Some of our not trusting is a good thing. Heaven knows that we have not always been well served by experts in many areas. The people who got us into Vietnam were, as David Halberstam wrote, “The Best and the Brightest.”
It is not a bad thing to question authority. The Hebrew prophets questioned authority. Jesus questioned authority. On the 500th anniversary of the Reformation, it is worth remembering that Protestantism is founded on the questioning of authority.
But we have gone far beyond a healthy skepticism.
It’s not just that we don’t trust the experts. We don’t believe there are such things as experts. For some people, the very idea that a person is an expert is an automatic disqualifier.
And that is part of what is going on in relation to the proposed deal with Iran.
Some of the criticism should be dismissed out of hand. Presidential candidate Mike Huckabee is indulging in outlandish campaign rhetoric when he says that President Obama is using this nuclear deal to “take the Israelis and march them to the door of the oven.” This is not appeasement. Secretary of State John Kerry is not Neville Chamberlain. And no one is giving away the Sudetenland.

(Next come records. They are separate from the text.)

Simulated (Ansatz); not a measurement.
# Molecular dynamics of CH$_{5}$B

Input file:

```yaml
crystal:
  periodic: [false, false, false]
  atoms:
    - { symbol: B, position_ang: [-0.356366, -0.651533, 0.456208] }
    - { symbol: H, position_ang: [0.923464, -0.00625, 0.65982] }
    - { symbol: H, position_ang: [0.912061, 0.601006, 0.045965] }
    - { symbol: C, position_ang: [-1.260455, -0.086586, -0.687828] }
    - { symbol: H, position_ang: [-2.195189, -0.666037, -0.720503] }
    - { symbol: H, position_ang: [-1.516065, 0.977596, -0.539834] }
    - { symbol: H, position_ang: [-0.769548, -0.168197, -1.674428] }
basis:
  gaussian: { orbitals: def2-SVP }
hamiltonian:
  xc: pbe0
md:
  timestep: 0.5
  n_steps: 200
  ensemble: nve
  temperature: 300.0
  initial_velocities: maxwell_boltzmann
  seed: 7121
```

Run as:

It is also worth noting, as we consider our concern for the security of Israel, that the Israelis already have a nuclear capability. Although the official government position is that they will neither confirm or deny the possession of nuclear weapons, there is widespread agreement that they do have nuclear weapons. It is the official position of the Israeli government to promise that they will not be the first nation to use a nuclear weapon in the region.
Iran’s Supreme Leader, Ayatollah Ali Khamenei, who succeeded Ayatollah Ruhollah Khomeini, the father of the Iranian Revolution, after Khomeini's death in 1989, is a genuinely scary guy, but he is not to be confused with Adolf Hitler. Hassan Rouhani, who was elected President in 2013 is generally perceived to be a moderate (admittedly a relative term), at least in comparison to his more bellicose predecessor, Mahmoud Ahmadinejad.
This deal will not cause the Iranian people to “greet us as liberators,” as Vice President Cheney famously predicted of the Iraqis when we went to war in 2003, but it could be the beginning of an improved relationship which would ultimately benefit the entire region. In a recent New York Times column, Nicholas Kristof observes, “Iran’s people are perhaps the most pro-American and secular of those of any country I’ve been to in the Middle East. (On my last trip to Iran, I took two of my kids along, and Iranians bought them meals and ice cream, and served them illegal mojitos.) The public weariness with the regime’s corruption, oppression and economic failings is manifest. I would guess that after the supreme leader dies, Iran will begin a process of change like that in China after Mao died.”
Opponents of the pact have made much of the crowds celebrating the deal in Tehran. We should note, however, that not everyone is celebrating. The people of Iran are celebrating what they expect will be the end of economic sanctions and a movement toward more freedom within their country. The militant Ayatollah’s have condemned the pact in a mirror image of the more hawkish leaders in the United States. Opponents in Iran warn that the United States government cannot be trusted.
Some have pointed out that our Saudi Arabian allies are against the deal, but these are the same “allies” who have supported Wahhabi Muslim extremism at home and exported it abroad in the various forms of the Taliban, Al Queda and ISIS. The Saudis are also the ones who provided the manpower to staff the 9/11 attacks on the World Trade Center and the Pentagon.
The people who negotiated this deal are experts in diplomatic relations, foreign policy, atomic energy, defense, and international economics. Thanks to C-Span, I was able to watch parts of the congressional hearings last week as members of the House of Representatives questioned Secretary of State John Kerry, Secretary of Energy Ernest Moniz, Defense Secretary Ashton Carter, and Secretary of the Treasury Jacob Lew. They were impressive, answering antagonistic questions with an almost encyclopedic grasp of the situation and a calm demeanor.
The Iran deal is not perfect, but it is a lot better than the alternative. In spite of the critics, there is very little downside. We are giving up sanctions that would erode anyway in return for closer oversight of Iran and the possibility of a much more peaceful future.